By Simon Bond

This is the biggest player in the history of the world.” So stated Lee Kuan Yew to Graham Allison, Director of Harvard Kennedy School’s Belfer Center for Science and International Affairs.

Graham Allison has written a deeply-insightful book entitled Destined for War: Can America and China Escape Thucydides’s Trap? Thucydides showed how “it was the rise of Athens and the fear that this installed in Sparta that made war inevitable.” Henry Kissinger is quoted on the dust-jacket of the book as follows: “I can only hope that the US-China relationship becomes the fifth case to resolve itself peacefully, rather than the thirteenth to result in war.” Few Americans appreciate how fast and far China has advanced.

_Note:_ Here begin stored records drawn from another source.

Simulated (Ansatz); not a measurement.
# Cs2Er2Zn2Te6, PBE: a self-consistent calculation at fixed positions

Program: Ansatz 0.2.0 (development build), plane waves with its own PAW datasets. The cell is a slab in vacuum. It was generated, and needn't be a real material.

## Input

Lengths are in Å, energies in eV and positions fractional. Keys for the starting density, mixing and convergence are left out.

We quote as follows: In my national security course at Harvard, my lecture on China begins with a quiz. The first question asks students to compare China and the United States in 1980 with their current rankings. Repeatedly, students are shocked at what they see. One glance at the chart with numbers from 2015 should explain why. In a single generation, a nation that did not appear on any of the international league tables has vaulted into the top spot.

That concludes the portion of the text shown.